I only have one of the Marshall reissues but it is such a great amp. I usually have it set clean-ish and hit the front with some sort of drive. Sweet, full cleans and raunchy drive tones are the order of the day!
 
Re: I'm having a JTM 45 clone made locally...

Thanks for the replies guys, seems kt66 is where I'm leaning. I totally get what everyone is talking about: the fluid compression and overdrive, the "good way" it flabs out. It really is an articulate "goldilocks" amp. Cleans and distortion aren't harsh, easy enough to keep clean or overdrive when you need it, not earsplittingly loud to bother the neighbors or family but loud enough to play satisfyingly in a band. Clean, fat Fender style lows and highs with extra silkiness in the delivery of each note. The one in question I liked soundly more than a Mojave plexi clone and an Orange Rocker 30 that happened to be in the studio too. Thought it had to be the one.
 
Re: I'm having a JTM 45 clone made locally...

its a classic design based on the fender tweed bassman amp (very different than any bf circuit). the glorious midrange focus is much of the magic of the amp, full but not overly tight bottom and strong but warm top end button it up in beautiful fashion. simple and direct. for the right player with the right guitar, its a delight. i prefer kt66 power tubes over others but a well build jtm45 should have a power tranny that can handle el34's or 6l6gc just fine as well. for me the biggest difference between a tweed bassman and jtm45 is the speakers. a 5f6 though a pair of g12m sounds and feels similar to a early marshall, not the same but similar
 
Re: I'm having a JTM 45 clone made locally...

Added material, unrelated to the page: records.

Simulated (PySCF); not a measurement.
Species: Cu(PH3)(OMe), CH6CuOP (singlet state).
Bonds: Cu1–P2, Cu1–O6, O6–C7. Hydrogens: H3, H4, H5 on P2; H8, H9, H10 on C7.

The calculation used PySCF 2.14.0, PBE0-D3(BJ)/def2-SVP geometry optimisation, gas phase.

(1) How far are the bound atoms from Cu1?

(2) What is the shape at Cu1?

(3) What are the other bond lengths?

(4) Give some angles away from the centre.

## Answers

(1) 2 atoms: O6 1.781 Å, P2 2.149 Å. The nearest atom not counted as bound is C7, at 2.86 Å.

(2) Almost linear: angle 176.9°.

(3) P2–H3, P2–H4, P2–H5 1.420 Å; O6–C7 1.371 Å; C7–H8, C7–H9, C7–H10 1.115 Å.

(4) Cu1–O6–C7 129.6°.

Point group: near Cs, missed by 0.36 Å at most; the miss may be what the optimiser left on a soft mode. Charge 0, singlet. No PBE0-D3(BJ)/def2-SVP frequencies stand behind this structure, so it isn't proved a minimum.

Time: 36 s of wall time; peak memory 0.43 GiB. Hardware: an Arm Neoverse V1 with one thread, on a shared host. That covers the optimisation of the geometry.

I have a hand-wired JTM45 boutique head. Uses KT-66. Haven't tried anything else in it. It's my #1 amp. Good for everything. Can do Fender clean and everything fully dimed really flabs out (in a good way) with afterburner jet kind of break up, with the right guitar and cabinet. My KT-66 bottles are "Golden Dragon", which if I understand correctly is from the company that is doing both the Gold Lion RI and the ValveArt KT-66s using the old Genelec tooling. All other tubes are NOS stuff; e.g. original Tung-Sol in P1, rectifier is GE/Westinghouse branded, not sure the actual maker. Have tried a JJ RI but the NOS GE sounded better. I'm very happy with this amp. I use others, but this easily could be the desert island head.